Tuesday, April 18, 2017

How many of the drowned man's admirable qualities are real, and how many are made up by the townspeople?

Almost all of the drowned man's admirable qualities in "The Handsomest Drowned Man in the World" are made up by the townspeople. The only thing they know for sure about him is that he is "much bigger than any other man, for he hardly fit in the house" (Marquez, 1) and that "he was the tallest, strongest, most virile and best-equipped man they had ever seen" (Marquez, 1).

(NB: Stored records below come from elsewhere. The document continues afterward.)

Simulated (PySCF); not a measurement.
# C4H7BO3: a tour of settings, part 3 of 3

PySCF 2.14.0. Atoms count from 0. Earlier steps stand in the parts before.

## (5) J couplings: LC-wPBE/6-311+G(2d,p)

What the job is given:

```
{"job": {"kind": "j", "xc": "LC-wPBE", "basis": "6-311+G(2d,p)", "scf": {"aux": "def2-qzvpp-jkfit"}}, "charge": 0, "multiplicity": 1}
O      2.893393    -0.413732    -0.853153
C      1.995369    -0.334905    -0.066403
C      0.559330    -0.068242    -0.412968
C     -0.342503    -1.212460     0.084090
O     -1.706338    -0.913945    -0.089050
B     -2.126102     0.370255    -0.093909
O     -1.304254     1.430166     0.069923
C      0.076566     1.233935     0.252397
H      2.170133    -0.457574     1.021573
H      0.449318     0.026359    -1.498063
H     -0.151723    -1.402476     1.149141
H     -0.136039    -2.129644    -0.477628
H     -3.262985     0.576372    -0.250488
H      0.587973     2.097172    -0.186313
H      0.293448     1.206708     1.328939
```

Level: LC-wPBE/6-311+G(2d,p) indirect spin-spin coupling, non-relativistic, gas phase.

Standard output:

The rest of the qualities that the townspeople bestow on the drowned man are characteristics that they dream up until they admire him beyond reason. They imagine his enormous house to fit his gigantic frame and how grand and dignified it must have been (Marquez, 2). They dream up that "he would have had such authority that he could have taken the fish from the sea by only calling them by name" (Marquez, 2) and that "he would have brought forth springs from between the driest rocks and would have been able to sow flowers on the cliffs" (Marquez, 2). They even make up a name for him and decide that he is called Esteban (Marquez, 2).
Due to "Esteban's" enormous size, the women soon start to imagine how he must have been in life. "They saw him condemned in life to pass sideways through doors, splitting his head open on the crossbeams" (Marquez, 2), and they imagine that he must have been humble and embarrassed by his size so that he would "remain standing during visits without knowing what to do with his tender, red hands, while the woman of the house searched for the most resistant chair" (Marquez, 2).